Market Talk – April 12, 2019


Recent figures show that Chinese trade with the U.S. has slumped. The figures suggest that the trade between the two countries is down 11% since the beginning of the year. China’s own internal figures are good with the country exporting 14% more in March and imports falling 7%, further increasing their trade balance.

The latest from the US-China trade agreement is that China would have to adhere to strict measures in order to prohibit currency manipulation. The Chinese government has often been accused of manipulating the Chinese yuan to keep the yuan artificially low by increasing the supply on the international markets. They manage to do this by buying USD, thus increasing the demand for dollars whilst supplying the international markets with Chinese yuan. Therefore, they have made Chinese goods cheaper and more attractive for exports.

In Canada, a parliamentary committee provided evidence that Chinese spies and agents are currently active in the country. They state that they are working towards promoting pro-Chinese positions within and amongst the members of parliament.

Last week, a report from the Asia Times suggested the BOJ has restructured to become more like a “hedge fund.” The BOJ balance sheet has now surpassed 4.9 trillion USD, which is larger than the country’s GDP. BOJ has been known to be a huge player in the Japanese domestic bond markets, taking over 50% of the existing securities. Now they are shifting focus to securities, hence making them more like a hedge fund.

Most of the major Asian stock markets had a green day today: SENSEX increased 160.10 points (0.41%) to 38,767.11, NIKKEI 225 increased 159.18 points (0.73%) to 21,870.56, Hang Seng increased 70.31 points (0.24%) to 29,909.76, KOSPI increased 9.01 points (0.41%) to 2,233.45, ASX 200 increased 52.60 points (0.85%) to 6,251.30. However, Shanghai took the opposite route and decreased 1.34 points (-0.04%) to 3,188.63.

The major Asian currency markets had a mixed day today:  The AUDUSD increased 0.0054 or 0.76% to 0.7177, the NZDUSD increased 0.0046 or 0.68% to 0.6772, and the USDJPY increased 0.3550 or 0.32% to 112.0050. The USDCNY took the opposite route and decreased 0.0177 or 0.26% to 6.7089

Gold decreased 0.39 USD/t oz. or -0.03% to 1,290.01 and Silver increased 0.0565 USD/t. oz or 0.38% to 15.0110.

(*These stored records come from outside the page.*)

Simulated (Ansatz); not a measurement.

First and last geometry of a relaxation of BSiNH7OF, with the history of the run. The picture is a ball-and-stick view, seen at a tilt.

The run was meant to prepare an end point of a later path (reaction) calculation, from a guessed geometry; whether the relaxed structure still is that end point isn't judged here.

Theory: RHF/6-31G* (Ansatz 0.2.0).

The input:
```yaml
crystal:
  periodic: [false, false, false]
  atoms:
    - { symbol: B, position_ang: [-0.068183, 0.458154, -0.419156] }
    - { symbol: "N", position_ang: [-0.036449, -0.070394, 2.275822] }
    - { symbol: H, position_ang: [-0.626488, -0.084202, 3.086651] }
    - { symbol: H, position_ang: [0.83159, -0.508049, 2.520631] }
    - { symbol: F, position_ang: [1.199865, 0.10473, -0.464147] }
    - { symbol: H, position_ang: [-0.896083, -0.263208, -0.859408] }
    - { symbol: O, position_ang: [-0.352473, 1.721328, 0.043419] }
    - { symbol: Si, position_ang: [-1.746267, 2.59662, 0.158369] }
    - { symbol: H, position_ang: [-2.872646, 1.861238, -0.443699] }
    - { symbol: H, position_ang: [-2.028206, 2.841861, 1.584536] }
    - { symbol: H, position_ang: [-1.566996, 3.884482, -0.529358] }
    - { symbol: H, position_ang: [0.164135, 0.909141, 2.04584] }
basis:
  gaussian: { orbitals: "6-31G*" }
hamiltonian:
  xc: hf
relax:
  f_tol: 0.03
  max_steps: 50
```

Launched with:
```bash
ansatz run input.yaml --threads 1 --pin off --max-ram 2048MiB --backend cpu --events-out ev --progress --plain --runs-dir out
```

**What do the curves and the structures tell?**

Some economic news from late evening yesterday:

South Korea:

  • Export Price Index (YoY) (Mar) increased from -2.5% to -0.5%
  • Import Price Index (YoY) (Mar) increased from 3.5% to 4.3%

New Zealand:

  • Business NZ PMI (Mar) decreased from 53.7 to 51.9
  • Electronic Card Retail Sales (YoY) (Mar) decreased from 3.4% to 0.7%
  • Electronic Card Retail Sales (MoM) (Mar) decreased from 0.6% to -0.3%
  • External Migration & Visitors (Feb) decreased from 5.3% to -1.3%
  • Permanent/Long-Term Migration (Feb) increased from 6,100 to 6,570
  • Visitor Arrivals (MoM) decreased from -0.3% to -1.5%


  • GDP (QoQ) (Q1) increased from 1.4% to 2.0%
  • GDP (YoY) (Q1) decreased from 1.9% to 1.3%
  • URA Property Index (QoQ) (Q1) decreased from 0.50% to -1.50%

Some economic news on Friday:


  • Retail Sales (MoM) (Feb)
  • Retail Sales (YoY) (Feb)


  • Exports (YoY) (Mar) increased from -20.8% to 14.2%
  • Imports (YoY) (Mar) decreased from -5.2% to -7.6%
  • Trade Balance (USD) (Mar) increased from 4.08B to 32.65B
  • M2 Money Stock (YoY) (Mar) increased from 8.0% to 8.6%
  • New Loans (Mar) increased from 885.8B to 1,690.0B
  • Outstanding Loan Growth (YoY) (Mar) increased from 13.4% to 13.7%


  • Bank Loan Growth decreased from 14.5% to 13.2%
  • Deposit Growth remain the same at 10.0%
  • FX Reserves, USD increased from 411.91B to 413.78B
  • CPI (YoY) (Mar) increased from 2.57% to 2.86%
  • Cumulative Industrial Production (Feb) decreased from 4.4% to 4.0%
  • Industrial Production (YoY) (Feb) decreased from 1.4% to 0.1%
  • Manufacturing Output (MoM) (Feb) decreased from 1.0% to 0.3%


The UK and the EU have now agreed to delay Brexit deadline until 31st of October – well past the June 30 extension that had been floated. This should give ample time for a deal to materialize, but who knows. The EU reiterated that this time should not be used wastefully in what are pretty embarrassing circumstances for the UK government. UK politician Nigel Farage, who will be our guest speaker at the next WEC (in Rome), has initiated a new “Brexit Party.” Although he stressed that the mandate will be similar to that of UKIP, its nature will be completely different. He was unhappy with the way UKIP was tarnished by far-right members and does not want the new party to promote intolerance. Farage speaking in the UK today stated, “I said that if I did come back into the political fray it would be no more Mr. Nice Guy, and I mean it.”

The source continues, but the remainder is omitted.